The self-defeating logic in Steve Bannon’s rallying cry against China-friendly corporate America

(Originally published here by South China Morning Post.)

Former White House adviser Steve Bannon made a splash in Washington last week with his call to brand those who have profited from business relationships with China as traitors.

The audience at the event erupted in cheers, not surprising given that it was comprised mainly of members of the Committee on the Present Danger: China, the latest iteration of a group originally formed in the 1950s to lobby Washington to take a harder line against the Soviet Union – in other words, God-fearing foreign policy hawks.

At the discussion, Senator Ted Cruz spoke about “the Chinese Communist Party’s academic and military espionage” and Saliah Hudayar of the East Turkistan National Awakening Movement, a Uygur advocacy group, gave a speech about the Chinese communists’ “war on faith”.

In a rallying cry, Bannon said stopping China’s advance, as the United States did with the Soviet Union, would be “the defining event of our time”.

“One hundred years from now, this is what they’re going to remember us for, and I guarantee you that we’re going to identify those members of the elite that sold us out and continue to sell out the American people and sell out the Chinese people.”

And then what? Let’s leave aside the fact that Bannon cares as much for the Chinese people as current White House adviser Stephen Miller does for the Latin American children separated from their parents at the US border. Bannon did cleverly work in a few words of praise for the Chinese people to provide cover from any accusation that his anti-China vitriol is racist.

It’s a shame that Bannon feels the need to issue dark threats, because many of his concerns, and those of the Committee on the Present Danger, are valid.
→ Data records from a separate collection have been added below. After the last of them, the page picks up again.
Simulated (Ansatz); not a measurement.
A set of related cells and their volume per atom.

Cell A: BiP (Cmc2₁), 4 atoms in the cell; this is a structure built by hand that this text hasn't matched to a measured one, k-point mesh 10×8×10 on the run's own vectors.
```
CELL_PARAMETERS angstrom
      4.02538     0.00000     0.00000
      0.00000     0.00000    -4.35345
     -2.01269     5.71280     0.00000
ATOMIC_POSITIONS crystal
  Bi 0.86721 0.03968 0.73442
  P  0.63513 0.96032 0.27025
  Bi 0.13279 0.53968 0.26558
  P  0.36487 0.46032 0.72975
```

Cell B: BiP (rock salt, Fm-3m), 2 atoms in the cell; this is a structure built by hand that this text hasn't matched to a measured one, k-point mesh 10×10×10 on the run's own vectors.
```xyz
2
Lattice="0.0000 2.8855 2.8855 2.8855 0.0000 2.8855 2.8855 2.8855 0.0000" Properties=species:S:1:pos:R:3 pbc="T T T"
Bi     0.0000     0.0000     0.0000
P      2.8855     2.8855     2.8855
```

It took too long for policymakers in Washington to realise that the Chinese Communist Party never was, and never will be, an ally of the US. And whatever trade deal Chinese Vice-Premier Liu He and US Trade Representative Robert Lighthizer may reach will not change this reality.

Beijing seeks to create a world order where individual political rights and privacy protections are weak, and where companies are granted access to the Chinese economy based not on global rules that apply equally but on the degree to which they support Beijing’s geostrategic priorities.

America did the same for decades, of course. But this kind of hegemony became more difficult as rules-based, multilateral institutions like the United Nations, the G20 and the World Trade Organisation began to wield more power.

Donald Trump and his closest allies aside, Washington decided the stability these institutions created was worth the checks they put on American power.

US policymakers had us believe that China would also buy into this once its economic growth gathered momentum.

That didn’t happen, and the US business elite – which wanted a piece of the economy that leapfrogged Britain, Germany and Japan to become the world’s second biggest – didn’t care. They also paid no mind to China’s militarisation of atolls in the South China Sea, which could ultimately threaten the shipping corridors on which global business depends.

And most of the US businesses Bannon detests failed to raise their voices when they discovered their computer systems were being hacked by Chinese cyberthieves.

Asked by National Public Radio recently about this deafening silence, James MacGregor, a former chairman of the American Chamber of Commerce in China, said: “Companies were afraid of China. American business companies’ incentives are to make money.”

So Bannon, the Committee on the Present Danger and many others have a right to feel vexed, but the answer is not some sort of national pogrom against anyone who has built business relationships with China.

Where would an initiative like this start and end? Would it indict every chief financial officer whose company’s supply chain has a link in China? Would it reach all the way to the deans of universities who started programmes on Chinese campuses?

How about the MBA professors who preached the gospel of globalisation? Would George W. Bush be put behind bars for ushering China into the WTO?

It’s easy to see Bannon’s vision turning into something like China’s Cultural Revolution of the 1960s and 1970s, when anyone with wealth was purged, a movement that caused endless misery and set the country back by decades. How could Beijing not relish the idea of the US inflicting the same kind of damage on itself?